September 30, 2013
I have no words to describe the beauty of the High Sierra. We climbed up Donohue Pass at over 11,000 feet to be presented with amazing views. We walked past countless peaks and alpine lakes. There was this jagged ridgeline that looked just like a dragon's back and tail. We went over Island Pass and descended to Thousand Island Lake. It was surreal and gorgeous and I really wanted to swim but the sun had just dipped below the horizon and it was WAY too cold to be jumping in lakes at 10,000 feet. The JMT and PCT diverge for about 14 miles and we took the JMT route as it is believed to be more scenic. So far, it goes past a chain of pristine lakes. We skirted Emerald and Ruby Lakes and are camped on the banks of Garnet Lake under a sky full of stars.
Leaving Tuloumne Meadows
October 3, 2013
After a stopover in Mammoth, we are back on trail this afternoon. On October 1st we walked 14 miles to the road and I got to take a very brief and very cold swim in Gladys Lake along the way. For some reason I love that feeling of not being able to breath and having pins and needles all over your skin that comes from jumping in near freezing water.
Shortly after we got to town, we got a call from Nat and Jane, our buddies we had hiked with in Washington who have been right behind us the last few months. It was so awesome to see them again, we went and had dinner and drinks and shared trail stories. It was a reunion long coming.
Yesterday, we hung out with Nat and Jane for the first part of the day and neglected to do any town chores. They headed back to the trail in the afternoon and we went off to the grocery store to resupply for our longest leg – nearly 160 miles and 9 days to Lone Pine. Let me tell you, we have A LOT of food and our packs are HEAVY. We did make the executive decision to mail our bear canisters home. There are a few short stretches of trail ahead that require them, but we plan to camp elsewhere or utilize bear boxes along the trail. They are heavy and awkward and I hate them, plus I highly doubt we would have been able to get all of our food in our packs with our bear canisters.
I found myself much more concerned and connected with the outside world during this town stay, probably because there are things going on that that affect us and our trail family. Washington has had horrible storms and already has substantial amounts of snow. There are PCT hikers that have required search and rescue and at least two hikers that are still unaccounted for as I write this. Many hikers have made the decision to take alternate, lower altitude routes or save the rest of the trail for another time. My heart goes out to all of the hikers and their families. It was been weighing heavily on my mind and I have been praying a lot that all of our fellow hikers find their way to safety and warmth.

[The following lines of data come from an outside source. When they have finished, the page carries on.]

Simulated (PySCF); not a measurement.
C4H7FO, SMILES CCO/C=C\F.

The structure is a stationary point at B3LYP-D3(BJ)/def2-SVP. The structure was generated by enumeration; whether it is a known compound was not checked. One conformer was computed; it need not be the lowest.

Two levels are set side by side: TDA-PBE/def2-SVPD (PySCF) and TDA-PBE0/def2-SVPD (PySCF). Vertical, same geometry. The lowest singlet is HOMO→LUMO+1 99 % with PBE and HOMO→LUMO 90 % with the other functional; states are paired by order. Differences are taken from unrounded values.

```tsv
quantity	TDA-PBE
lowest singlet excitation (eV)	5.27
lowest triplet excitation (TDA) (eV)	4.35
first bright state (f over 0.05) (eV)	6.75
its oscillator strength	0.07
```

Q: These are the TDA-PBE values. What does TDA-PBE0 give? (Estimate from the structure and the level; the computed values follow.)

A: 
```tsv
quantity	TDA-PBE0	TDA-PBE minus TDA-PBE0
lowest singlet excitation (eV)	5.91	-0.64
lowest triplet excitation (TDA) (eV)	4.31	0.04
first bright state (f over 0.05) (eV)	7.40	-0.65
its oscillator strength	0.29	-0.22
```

Our other, and certainly lesser concern is that the Federal government shutdown means that National Parks are currently closed. We have yet to pass through Kings Canyon and Sequoia National Parks but will be doing so in the next few days. To me, it seems ridiculous for the forest to be “closed” and unfathomable to skip around these beautiful sections of trail after all we have gone through to get here. And so we will walk on.
Devils Postpile National Monument, near Reds Meadow
October 4, 2013
This morning we were exhausted and slept until 8:30. While we were breaking down camp, we ran into Andrew, a southbound JMT hiker. We all set off, glad for a bit of company. The weather is clear but cold, with wind that continued throughout the night and into the morning. The wind died down in the afternoon and it was actually pretty warm. Due to our late start I sadly did not have time to swim, but we did walk past many enticing lakes. Maybe swimming will motivate me to get up early tomorrow. We trekked up and over Silver Pass at around 11,000 feet. It is lovely to walk through the Sierra in the autumn. The aspen trees are turning color, their delicate leaves rustling in the breeze like golden coins.
We walked about 19 miles to camp, which was Andrew’s longest hiking day to date. He was a rock star and super fun to talk to. We camped near a northbound JMT hiker, Kevin, and all had dinner together. Ben seems to have another cold coming on, so hopefully he will feel better in the morning.
October 5, 2013
I am super tired, so tonight’s entry might be brief. We woke up early this morning, and immediately started climbing up Bear Ridge. Aspens line the trail, ranging from gold to rusty orange-red. My ascent was slowed by taking a million and a half pictures of their beautiful leaves. Nat and Jane left us trail magic in the form of ice cold Dr. Peppers, which truly made our day.
We took lunch at Marie Lake, and I went for a swim. It was actually warm today, and I sat and soaked in the sun, marveling at the sapphire water surrounded by bright granite peaks. While Ben took a nap in the shade, I spread BJ’s ashes in the water and listened to The Postal Service and Placebo. It was so vast and so quiet; my only company a hawk circling above the water. I felt so at peace.
After lunch, we went over Selden Pass and made our way along two more beautiful lakes. We walked about 22 miles before calling it a night.
Looking down on Marie Lakes
October 7, 2013
To me, thru-hiking means so many different things. Not only walking through country, walking across states, walking miles, but walking through seasons, walking through weather, walking through obstacles. The trail presents both mental and physical challenges.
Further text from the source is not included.